Over the last five years, Leni Gas and Oil (LGO) has amassed significant assets and expertise in the field of redeveloping proven onshore oil reserves.
The company began with its 100 per cent owned Ayoluengo Oilfield in Spain, as well as various other assets around the world, but over time has shifted its core focus towards its growing footprint in Trinidad.
Elaborating on the company’s business model, CEO Neil Ritson says: “Every step we take is about increasing production of existing reserves, whether that’s through the current wells or by drilling new wells. Each decision is based on its economic merits and where the payback time is realistically short. Naturally some of the work that we carry out is simply to obtain information in order to better understand the field, but again this is focused towards enhancing production and the resulting revenue. The current high oil price means that it is possible to take these older fields, which may have been neglected in the last ten or 20 years, and to capitalise upon the existing facilities and reserves to generate new economic returns.

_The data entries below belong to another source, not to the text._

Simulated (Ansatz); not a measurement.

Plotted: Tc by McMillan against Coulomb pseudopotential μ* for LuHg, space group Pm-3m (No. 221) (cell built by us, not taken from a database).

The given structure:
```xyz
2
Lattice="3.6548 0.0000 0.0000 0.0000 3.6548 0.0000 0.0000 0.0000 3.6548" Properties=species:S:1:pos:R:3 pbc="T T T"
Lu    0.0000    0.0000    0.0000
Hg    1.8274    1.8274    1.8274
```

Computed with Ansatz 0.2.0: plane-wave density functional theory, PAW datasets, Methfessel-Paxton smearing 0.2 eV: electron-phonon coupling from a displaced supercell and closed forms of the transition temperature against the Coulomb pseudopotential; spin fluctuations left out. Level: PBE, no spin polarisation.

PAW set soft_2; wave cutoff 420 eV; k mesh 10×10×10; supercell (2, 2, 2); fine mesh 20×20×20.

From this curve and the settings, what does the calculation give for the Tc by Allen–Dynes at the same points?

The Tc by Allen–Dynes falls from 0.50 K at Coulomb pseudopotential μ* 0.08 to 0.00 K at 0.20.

“A good example of this is a field like Goudron, which we have recently acquired in Trinidad. This field was first discovered in the 1920’s, with most of the facilities built by Texacoin the 30 years up until 1986. It is a field where we can make use of the existing wells. Just recently we carried out a work-over on one of the original 1927 wells, which is still making economic production today. By improving the facilities, we are already seeing the results in terms of rising production levels, and once we have learnt more about the site we will start drilling new state-of-the-art wells to continue to tap the reserves, which are estimated at over seven million barrels. Then there are even further steps we can take beyond that with secondary recovery of oil, which has not yet been tried at Goudron,” he enthuses.
LGO acquired this particular field earlier in the year, and after just a month onsite already managed to exceed its initial milestone target of over 100 barrels of oil per day (bopd). In total Goudron is estimated to have around 300 million barrels of oil in place, with recovery to date of just a few per cent. Production from the field is currently coming from around 16 wells, but with 90 existing wells in total before new drilling even begins, the potential to rapidly increase output is apparent.
Goudron is not the company’s only asset within Trinidad though, with LGO also holding a 50 per cent interest in the Icacos field in the southwest, and 100 per cent ownership of new leases in the surrounding Cedros Peninsula. This area presents significant opportunities going forward, particularly in terms of deeper reserves as currently most of the production LGO has achieved in Trinidad is in shallower wells of less than 1000-metres deep. Furthermore, the company has now signed-off on a 49 per cent share of the Moruga North field, which should see the announcement of a drilling programme in 2013.
While enlarging its footprint in this way in Trinidad, LGO has also looked to divest itself of any non-core assets including its Gulf of Mexico business and a minor presence in Malta. The company currently retains the Ayoluengo field in Spain, where it has continued to improve profitability and production, but with the intention of selling this asset in the near future. “In looking at how we could advance our business, we found that we were quite constrained in terms of our Spanish assets,” describes Neil.
“There is a lack of significant oil industry in Spain, with Ayoluengo being the only material onshore producing oilfield in the country. This is very different to Trinidad where there are upwards of 30 to 40 producing fields with thousands of wells. As such, there is not much of a service industry in Spain that can support our activities, and new capital works are very expensive to implement. This is a complete contrast to Trinidad, which is not only inherently a cheaper operating environment, but much more flexible with ready access to service providers,” he continues.
Ultimately though LGO’s biggest barrier to progression in the Spanish market has been the economic downturn and subsequent challenge in gaining access to capital. “With only limited capital at our disposal we wanted to ensure we leveraged this to the highest amount of productive work, and this wasn’t available in Spain,” clarifies Neil. “By moving into a lower cost jurisdiction such as Trinidad we have been able to accelerate our development programme, and the future sale of Ayoluengo will help liberate further capital to support this.”
Having spent the last year acquiring assets in the area, Trinidad is clearly the key to LGO’s future at this time. The company is now focusing on delivering on the market expectations it has created. “The bulk of our short-term growth can and will be in Trinidad. We have aspirations that over the next five years that we will have a diversified set of assets across the country, and ultimately to be a top tier player there, growing production to perhaps 5000 bopd. Certainly there is potential in the assets we have to achieve this, and as we diversify the portfolio that should strengthen our ability too,” elaborates Neil.
“Alongside this we have been growing our skills set by accumulating considerable expertise in well management, work-over, and new technologies like sand control. These are very applicable to our Trinidad fields, but as we roll forward there are certainly other markets where that know-how could be applied effectively. Although we are concentrating on Trinidad at this time, our strategy would appear to have considerable repeatability over the next few years and longer-term we may look to add another core area to the business with similar characteristics in terms of an onshore, fiscally safe jurisdiction with potential for 5000 bopd,” he concludes.